You want cynicism? You want clever, obscene, hilarious cynicism? James Joyce's Ulysses is a real gusher.


June 10, 2012

You want cynicism?  You want clever, obscene, hilarious cynicism? James Joyce's Ulysses is a real gusher.

It's got give-a-shit med students, gimlet-eyed fiction writers, seen-it-all political hacks, jaded journos.  It plunks this posse down in the land of the drink-sodden sentimentalist and lets it blast away at church, nation, family, love, and death.

Yet Ulysses is actually a sentimental novel.  It recognizes that cynicism can be an ex-idealist's bitter self-defense, and it wants to rescue one of its characters - Stephen Dedalus - from the destructive effects of this tactic. 
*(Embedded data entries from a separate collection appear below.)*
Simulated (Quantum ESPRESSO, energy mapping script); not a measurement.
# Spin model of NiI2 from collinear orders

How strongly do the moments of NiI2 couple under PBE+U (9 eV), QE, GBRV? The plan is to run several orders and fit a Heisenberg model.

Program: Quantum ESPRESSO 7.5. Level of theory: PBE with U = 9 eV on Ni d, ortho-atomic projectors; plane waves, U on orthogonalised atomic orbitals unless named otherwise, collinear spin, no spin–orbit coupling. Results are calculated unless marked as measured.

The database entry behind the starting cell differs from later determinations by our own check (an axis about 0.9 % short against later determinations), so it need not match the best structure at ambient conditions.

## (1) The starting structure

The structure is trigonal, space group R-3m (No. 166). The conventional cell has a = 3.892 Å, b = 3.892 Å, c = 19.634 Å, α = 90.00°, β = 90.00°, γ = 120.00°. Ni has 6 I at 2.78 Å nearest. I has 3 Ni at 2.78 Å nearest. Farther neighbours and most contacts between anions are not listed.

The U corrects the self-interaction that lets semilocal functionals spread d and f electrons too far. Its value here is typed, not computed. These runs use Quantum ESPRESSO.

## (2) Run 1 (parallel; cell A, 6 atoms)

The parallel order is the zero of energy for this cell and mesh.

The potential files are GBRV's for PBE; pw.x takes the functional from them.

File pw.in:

Of course Dedalus can't be rescued via conventional treacly sentiment; once he's understood the dead end of Buck Mulliganesque cynicism, he needs to see that not all heartfeltness is a species of idiocy.


I think Dedalus begins to understand the complexity of sentiment when, during his late-night conversation with Leopold Bloom, Bloom stalwartly fails to get Stephen's cynicism.  Bloom is an earnest, sensitive man, and he assumes Dedalus is the same; whenever Stephen unloads his killing wit, Bloom attempts - in order to keep the conversation alive, the human connection going - to interpret what he has said as non-nihilistic seriousness. 

Stephen - grieving, disappointed in his writing, lonely, has given up; Bloom -  with more cause for despair - has not, and he seems to be modeling for Stephen a way to retain love of humanity as well as hopefulness.  Bloom's idealism, with its elements of grandiosity and delusion, has been massacred in the Nighttown section of the novel; but that doesn't mean we're supposed to dismiss his hopefulness and his various schemes for social improvement as absurd. 


I'm thinking about all of this because I've been sitting on the beach rehearsing the sections of Molly Bloom's soliloquy that I'll be reading at the Irish embassy's Bloomsday reception this Saturday in Washington.  The parts I've chosen have a lot of singing in them (Molly is a professional singer), and the songs tend to be very sentimental.  One in particular - Love's Old Sweet Song - has been streaming through the consciousness of various characters throughout the novel; but now, in the very late hours at the very end of this very long day, it takes on special resonance as it comes to us via Molly. 

Despite Molly's absurd preening as she imagines herself performing the song, and despite its unabashed old-timey sentiment, the song gradually become an emotionally exact summation, a beautiful valedictory, for the novel about to end.  

Tho' the heart be weary, sad the day and long, Still to us at twilight comes love's old song... Past twilight now, James Joyce's Ulysses becalms itself after the sad agitations of its long day; but for all the complexity of consciousness and setting the novel has explored, its essential theme has been the simple one of the persistence of human love, the persistent need of almost everyone (except for loveless cynics like Buck) for love, and the persistent ghostly power of those we've loved and lost.  Stream of consciousness sounds very grand, but in Ulysses a lot of it consists of nattering on and on with the departed or the estranged loved one, or with your sense of your own loved and lost youthful past.  As final conveyance of these themes, the corny, wistful, tuneful Old Sweet Song does very nicely.